Come on, you know you're curious. You know you want to know more. Just take a little peek. Hide out in your car. Drive by in the morning...afternoon...midnight.
I'm talking about when STALKING is a GOOD thing. When you're buying a house!
As a local New Braunfels real estate agent and expert, I know the areas around my town. I know what has sold, what the values are, and many times the most desirable area to live in within the neighborhood. However, I don't know the nuances of a neighborhood unless I live there or have stalked it myself.
In my neighborhood, I can tell you all about my neighbors. For instance, there's the neighborhood kid who spends his evenings going door-to-door asking if the other kids can play...whether he knows them or not. He's been known to peek inside windows, too. That would be MY child. (Who can really BLAME him...he's an only child!) Then, there's the granny who walks her dog a couple of times a day and yells at solicitors (thank goodness!). She's the one who makes sure the kids don't talk to strangers, either. There's the teenage kid down the street who likes to play his drums, the longsuffering basset hound a few doors down, the Generation Xers who have parties in their garage every Friday night, and the weekend warrior with the meticulous lawn who tries to one-up my husband in the holiday lights department. If you live in my neighborhood, you'd know that my house is where anyone can stop by for hot dogs and nachos on Halloween. You'd know that you're welcome to come over anytime you smell the grill. You'd notice it seems we have a revolving door just for the kids that constantly come and go. (Many parents just drop them by because they think that surely we wouldn't notice one more.) Unless you live on my street, however, you probably wouldn't know these things.

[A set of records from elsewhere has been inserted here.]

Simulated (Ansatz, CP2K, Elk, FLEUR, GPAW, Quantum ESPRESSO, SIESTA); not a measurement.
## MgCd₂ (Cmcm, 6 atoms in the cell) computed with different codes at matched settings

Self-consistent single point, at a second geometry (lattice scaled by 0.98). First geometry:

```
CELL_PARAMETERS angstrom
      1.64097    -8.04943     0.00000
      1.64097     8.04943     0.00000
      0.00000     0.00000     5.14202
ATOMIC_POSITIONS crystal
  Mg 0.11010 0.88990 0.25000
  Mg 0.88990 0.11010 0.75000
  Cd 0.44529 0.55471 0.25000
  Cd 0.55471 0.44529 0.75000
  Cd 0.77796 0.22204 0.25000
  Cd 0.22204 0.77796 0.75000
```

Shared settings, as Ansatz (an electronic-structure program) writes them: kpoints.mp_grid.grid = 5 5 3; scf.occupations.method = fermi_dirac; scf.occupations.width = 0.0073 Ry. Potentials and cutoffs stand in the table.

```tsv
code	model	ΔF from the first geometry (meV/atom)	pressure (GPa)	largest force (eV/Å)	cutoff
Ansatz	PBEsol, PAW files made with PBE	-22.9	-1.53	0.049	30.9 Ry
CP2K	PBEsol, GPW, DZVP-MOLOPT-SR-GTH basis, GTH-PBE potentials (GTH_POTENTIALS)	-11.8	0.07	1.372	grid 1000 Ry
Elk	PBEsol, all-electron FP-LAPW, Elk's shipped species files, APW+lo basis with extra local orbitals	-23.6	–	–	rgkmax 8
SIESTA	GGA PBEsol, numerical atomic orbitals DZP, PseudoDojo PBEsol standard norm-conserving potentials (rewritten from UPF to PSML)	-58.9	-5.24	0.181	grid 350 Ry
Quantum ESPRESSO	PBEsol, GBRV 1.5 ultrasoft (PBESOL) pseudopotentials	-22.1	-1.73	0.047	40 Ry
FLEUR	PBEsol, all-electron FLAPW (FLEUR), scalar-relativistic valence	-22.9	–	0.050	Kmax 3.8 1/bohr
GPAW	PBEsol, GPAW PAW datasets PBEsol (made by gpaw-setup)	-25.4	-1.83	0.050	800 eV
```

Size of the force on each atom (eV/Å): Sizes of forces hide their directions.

As a real estate agent, I can provide you with market information, sold values, school ratings and even crime statistics...but, I can't tell you if you're living next door to a guy who likes to have raves every Thursday at midnight. I can't tell you if there's a garage band that practices death metal til 3 a.m. on the weekends. The house you love might be picture perfect on Sunday at the open house at 2 p.m., which, by the way, is when the frat boys living next door are sleeping off their bender from Friday and Saturday.
So, my point is, if you think you've found the perfect house for you don't fail to take a good look at the neighborhood. Take a walk in the evening and on the weekend. Maybe talk to a neighbor on your walk. Drive through the neighborhood in the evening. In Texas, buyers have the right, for a nominal feel, to buy a short period of time to terminate a contract for any reason. This is a perfect time to get a "closer look" and if you find out the house is located next to a choir of basset hounds, you just might be glad you did a little house stalking.